The martyrdom of Imam Hussein permeates all aspects of Iranian life.
NOOSH ABAD, IRAN - NOVEMBER 13: Iranian Shiite Muslims enact the story of killing Imam Hussein during the annual religious performance of "Taazieh" November 13, 2013 in Noosh Abad near the central city of Kashan, Iran. The event marks the mourning period of Ashura commemorations, in which Imam Hussein, grandson of Islam's Prophet Mohammed, was killed by armies of the caliph Yazid near Karbala in 680 AD.  (Photo by Majid Saeedi/Getty Images)

TEHRAN, Iran — Black are the streets of Iran. Disheartened voices emanating from huge speakers can be heard wherever you go, and large groups of men and women line up in front of mourning centers, tears in their eyes and signs of sadness on their faces. “Is there anyone to help me?” cries the aza, or mourning, reader, quoting Imam Hussein, the Shiites' third imam and the son of Fatima, the daughter of the Prophet Muhammad. “Is there anyone to help the grandson of the holy prophet?” he continues, as cries get louder. These sounds create the soundtrack of Tehran and other Iranian cities during the days of Ashoura.

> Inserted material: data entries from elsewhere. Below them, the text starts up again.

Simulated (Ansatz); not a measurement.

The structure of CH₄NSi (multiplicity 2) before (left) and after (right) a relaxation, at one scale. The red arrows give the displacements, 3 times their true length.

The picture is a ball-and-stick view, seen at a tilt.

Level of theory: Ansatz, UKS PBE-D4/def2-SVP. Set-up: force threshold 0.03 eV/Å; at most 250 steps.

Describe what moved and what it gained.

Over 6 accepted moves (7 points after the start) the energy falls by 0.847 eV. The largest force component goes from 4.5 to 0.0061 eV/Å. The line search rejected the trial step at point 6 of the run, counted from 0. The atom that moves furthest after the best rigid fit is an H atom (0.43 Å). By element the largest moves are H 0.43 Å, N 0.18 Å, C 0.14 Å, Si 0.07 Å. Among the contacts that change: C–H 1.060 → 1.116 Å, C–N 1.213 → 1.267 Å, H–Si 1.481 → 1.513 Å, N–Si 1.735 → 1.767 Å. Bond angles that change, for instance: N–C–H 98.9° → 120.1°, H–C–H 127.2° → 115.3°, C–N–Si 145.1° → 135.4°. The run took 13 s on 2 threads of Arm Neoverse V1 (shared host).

Despite its religious roots, Ashoura is not just an occasion commemorated by religious people in Iran; it’s a part of the Iranian collective conscience, something that is treated as cultural heritage, like commemorations of Nowruz, the Persian new year. The values of the historic incident behind Ashoura make it relevant to everyone’s thoughts and beliefs in Iran: Who doesn’t want freedom? Who is against the struggle for reform? Who can’t respect sacrifice?